"Engineers need very specific requirements." I overheard this today, thankfully not from someone at my company. But it pissed me off. This statement implies that software engineers can't think through complex and ambiguous customer problems, that they need someone to carefully prepare very specific widget designs for them to build. That they can't figure out the very specific requirements themselves, if necessary. I suppose if the requirements weren't specific enough, they might ask questions! Questions that only the customer can answer! And maybe not even them! And then maybe they would have to figure it out for themselves and iterate on an idea until the customer is satisfied! Oh no! I'm sure the person who said this was acting in good faith, but siloing engineers off and only feeding them "requirements" robs them of the opportunity to understand and solve the real problems and have real impact. It also wastes time with unnecessary feedback loops. Worst of all, it holds them back from growing into more product and business-oriented directions, which can have a negative impact: on their careers. The next time someone tells you that engineers need very specific requirements, don't argue. Just ask to invite the engineers to the next meeting to discuss the requirements with them directly. Bring them into the process. If you get pushback, go to the engineers directly. The best software engineers I know would appreciate it.
And yet the majority of interview processes favor those who do but not think - those who don’t question the purpose of a hole but how deep should it be. God forbid you even question the existence of a hole.
Oook, but you've surely met software engineers that sigh, fidget, and roll their eyes in meetings and say "Just let me know when you've got a spec for me to code". It can't be just me.
Thing is - in my opinion - exactly this type of engineer will be replaced by AI sooner or later. I had those people in the past and it's annoying to have such ones for whom you have to prepare everything so precisely that I could have done it almost myself. What's the problem with - for instance - starting with an incomplete design or a mock and come to those details later. What's the problem to communicate with product managers or designers later when things turn out to be unclear? Sorry - if you just want to code then, I think, you won't remain in a couple of years..
We should change the language to gathering “Problems” instead of “Requirements”.

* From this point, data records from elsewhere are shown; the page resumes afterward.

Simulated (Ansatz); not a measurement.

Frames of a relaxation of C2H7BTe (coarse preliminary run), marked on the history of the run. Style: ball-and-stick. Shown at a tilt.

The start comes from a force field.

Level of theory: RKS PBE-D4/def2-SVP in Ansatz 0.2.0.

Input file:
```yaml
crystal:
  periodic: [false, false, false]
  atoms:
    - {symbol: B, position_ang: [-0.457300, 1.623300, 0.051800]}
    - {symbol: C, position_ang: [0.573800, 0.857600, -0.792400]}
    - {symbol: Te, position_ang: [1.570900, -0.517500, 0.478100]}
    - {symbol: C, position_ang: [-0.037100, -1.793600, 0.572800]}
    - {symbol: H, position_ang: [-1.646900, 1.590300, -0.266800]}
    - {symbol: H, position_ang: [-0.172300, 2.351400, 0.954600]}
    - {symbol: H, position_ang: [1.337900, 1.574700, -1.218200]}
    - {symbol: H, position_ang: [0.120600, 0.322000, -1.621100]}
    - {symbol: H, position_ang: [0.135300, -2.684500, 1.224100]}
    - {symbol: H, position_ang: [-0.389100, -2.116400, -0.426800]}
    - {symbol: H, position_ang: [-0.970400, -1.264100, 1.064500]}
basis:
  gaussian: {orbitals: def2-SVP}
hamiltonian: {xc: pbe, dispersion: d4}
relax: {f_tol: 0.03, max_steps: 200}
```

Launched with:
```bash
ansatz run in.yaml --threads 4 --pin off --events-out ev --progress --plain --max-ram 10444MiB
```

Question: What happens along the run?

The best part of my job is debating ambiguous requirements with the software team and finding out all the ways in which something could break and coming up with solutions. Creativity and engineering can and should coexist.
What that does, is move a big chunk of what a developer might successfully do themselves, into the management layer, in advance of the work. Unfortunately, in a structured org, the maximum speed, scope, and complexity of work are primarily constrained by the flow through the bottleneck. So now your highly paid "big thoughts" staff are moving at a crawl, because they are doing technical work for many developers - work for which they have neither the bandwidth, nor the contextual awareness, to do well. It's like routing your whole network through one CPU - except with people. Engineers need very specific requirements *sometimes*. There are certain projects where highly technical requirements come from an external tool or policy. But when this level of control is not needed, and there are more unknowns, just let the dev use their brain. I mean, why rent their brain and not use it?! But this requires being able to clearly describe what you are trying to accomplish and why *without* those specific requirements, leaving room for the dev to solve. And frankly, that's harder to do, harder to measure, and less showy. It requires both discipline and trust. So... managers don't do it.
The problem with requirements, particularly specific requirements, is that they assume that the cost/benefit analysis has already been conducted correctly, but with software the true costs and benefits rarely reveal themselves up front, they ooze out as the code takes form. But the blame lies on both sides, look at all the development teams insisting on using ‘scrum’: having all features broken down into bite size stories that must be fully specified and specced before development, then refusing to commit to delivering anything more than 2 weeks in advance. Responsibility and decisions must sit together, if a development team refuses to estimate and plan features from high level descriptions then they lose the right to implement those features from those descriptions, whoever is taking that responsibility to break it down, plan it and commit to delivering is the one that gets to determine the specifics.
more often this becomes a bandwidth issue and interests for the team where software engineers spend time to solve problems and not identify one. On another note it makes sense to include your senior engineers who have considerable experience building such products for customers in those customer discussions to gain trust for the customers as well as have the product manager gain considerable insights with those interactions.
this statement implies that software engineers are accumulating management, lead and product roles without being payd for it :) it also pissed me off when i hear something like: "this engineer must have an eye on the product" - so why do we have product, management and lead teams? I believe this is a strong skill that must be developed by those who want to be on leading roles, its a must have, nothing wrong with it - but its not a software development skill, is a management skill, put this on the "engineer requirement" its the same that bricklayers need to validate the engineer's and architect's work, or that engineers must construct the building themselves.